Peter Thomas Sidoti: Can you just talk to your inventory levels as well as your need for future financing?

Claudia Goldfarb: So from an inventory perspective, we still have quite a bit of finished goods from last year. The good thing about our inventory is that it has a very long shelf life, and we continue to sell through that inventory. There are 2 SKUs that we are working through at a discount, which are the sweetener geeks and sweet worms. So those 2 were moving through discount channels, but the rest is remaining at regular retail and continues to perform well. In regards to what we’re going to need from a financing perspective, right now, with our current run rate, we’re fine. Once we expand if we want to do further R&D or move into some adjacent categories, then that’s something we’ll evaluate at that time. But for right now, business is stabilized. Sales are in a good spot for where we are. We still need to rightsize our occupancy costs, but we’re actively working through that. And that’s where we are with those things.

Peter Thomas Sidoti: How long until your cash flow breakeven at this point, do you think?

Claudia Goldfarb: That’s a good question. I would say before the end of the year, but we’re making really good progress right now. So from a cash perspective. And Donna, you can speak a little bit to this if you’d like. We’re holding steady where we are right now.

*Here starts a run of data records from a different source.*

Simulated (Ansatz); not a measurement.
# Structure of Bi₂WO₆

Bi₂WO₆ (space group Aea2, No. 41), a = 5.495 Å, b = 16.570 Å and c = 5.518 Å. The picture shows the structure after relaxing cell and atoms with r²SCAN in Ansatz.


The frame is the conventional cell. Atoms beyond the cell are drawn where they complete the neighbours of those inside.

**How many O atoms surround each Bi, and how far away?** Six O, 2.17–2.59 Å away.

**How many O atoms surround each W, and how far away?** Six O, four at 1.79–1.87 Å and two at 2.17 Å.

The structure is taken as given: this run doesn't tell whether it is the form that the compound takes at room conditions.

Donna Guy: Yes, I would agree.

Operator: [Operator Instructions] Okay. And I am showing there are no further questions in the queue at this time. So I will turn the call back over to Claudia for closing remarks.

Claudia Goldfarb: Thank you, everybody, for joining us today. We feel very positive about the steps that we’ve taken thus far and where we’re going to keep going from here. So I appreciate the time, and have a great day, everyone.

Operator: This does conclude today’s conference call. Thank you for participating, and you may now disconnect.